Monday, 11 March 2013

Wealth Inequality in the UK

Watch this excellent video which illustrates something that many people find difficult to picture - the extraordinary inequity of wealth distribution in the developed world. This graphically represents US inequality:

The US is close to the most unequal country in the world, by wealth; here's the key graphic again, this time from Mother Jones:
Now, things aren't so bad in the UK, so I thought I would just re-draw that top graph, the actual distribution of wealth, for the UK*, for comparison:

So we can see that the UK distribution of wealth is not even better than what Americans think their own distribution is, let alone what they think it should be.

EDIT: The UK figures are - Top 20% own 69% of the wealth, next 20% the next 18% (top 40% own 87%), next 20% the next 9% (top 60% own 96%), next 20% the next 3.5%. The bottom 20% own 0.5% (that's half of one percent) of the country's wealth. That's right, the bottom 1 in 5 only own a two-hundredth of the wealth, and the bottom 2 in 5 only own a twenty-fifth of the wealth. Half the population own less than a tenth of the wealth. I think, apart from the measurable bad outcomes that result, everyone with a sense of fairness would concede that is not fair, as the bottom chart shows.

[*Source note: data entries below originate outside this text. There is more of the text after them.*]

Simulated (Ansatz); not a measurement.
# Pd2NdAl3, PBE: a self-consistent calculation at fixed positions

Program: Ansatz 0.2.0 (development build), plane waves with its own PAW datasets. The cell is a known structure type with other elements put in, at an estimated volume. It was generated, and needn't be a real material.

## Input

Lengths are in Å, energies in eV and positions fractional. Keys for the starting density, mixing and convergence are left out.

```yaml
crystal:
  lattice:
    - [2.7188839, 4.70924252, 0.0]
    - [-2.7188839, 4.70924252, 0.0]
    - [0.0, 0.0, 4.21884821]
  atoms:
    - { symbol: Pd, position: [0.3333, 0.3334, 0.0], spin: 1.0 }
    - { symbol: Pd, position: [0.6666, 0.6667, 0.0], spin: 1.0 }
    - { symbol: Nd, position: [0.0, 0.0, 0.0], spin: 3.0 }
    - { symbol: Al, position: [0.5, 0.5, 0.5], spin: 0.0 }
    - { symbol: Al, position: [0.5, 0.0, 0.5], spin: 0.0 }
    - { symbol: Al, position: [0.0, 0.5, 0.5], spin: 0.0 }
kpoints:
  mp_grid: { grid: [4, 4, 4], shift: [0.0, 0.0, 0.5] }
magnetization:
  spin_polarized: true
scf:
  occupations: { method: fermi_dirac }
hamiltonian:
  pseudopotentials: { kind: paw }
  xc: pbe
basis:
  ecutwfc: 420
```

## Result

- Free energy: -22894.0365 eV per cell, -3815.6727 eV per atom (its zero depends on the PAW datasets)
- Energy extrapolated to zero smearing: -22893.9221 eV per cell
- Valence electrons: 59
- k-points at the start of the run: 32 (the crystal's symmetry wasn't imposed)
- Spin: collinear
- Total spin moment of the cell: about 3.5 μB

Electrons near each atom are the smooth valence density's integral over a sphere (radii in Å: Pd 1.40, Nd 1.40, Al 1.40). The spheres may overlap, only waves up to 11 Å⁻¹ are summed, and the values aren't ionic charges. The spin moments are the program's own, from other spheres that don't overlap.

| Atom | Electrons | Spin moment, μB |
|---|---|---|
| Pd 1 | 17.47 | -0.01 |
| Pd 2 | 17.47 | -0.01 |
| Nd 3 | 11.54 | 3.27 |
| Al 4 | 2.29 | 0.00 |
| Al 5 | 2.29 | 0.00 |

For the reason why this matters, check out the Equality Trust.

* I calculated the figures from this data, which listed the wealth of each percentile except the top 1%, for some reason (ungraphable!). I guestimated the wealth of the top 1% from this article, which cited data saying they owned 25% of the wealth in the UK (it's 40% in the US, according to the video above). Not terribly scientific I agree, but I doubt the actual figures are much different.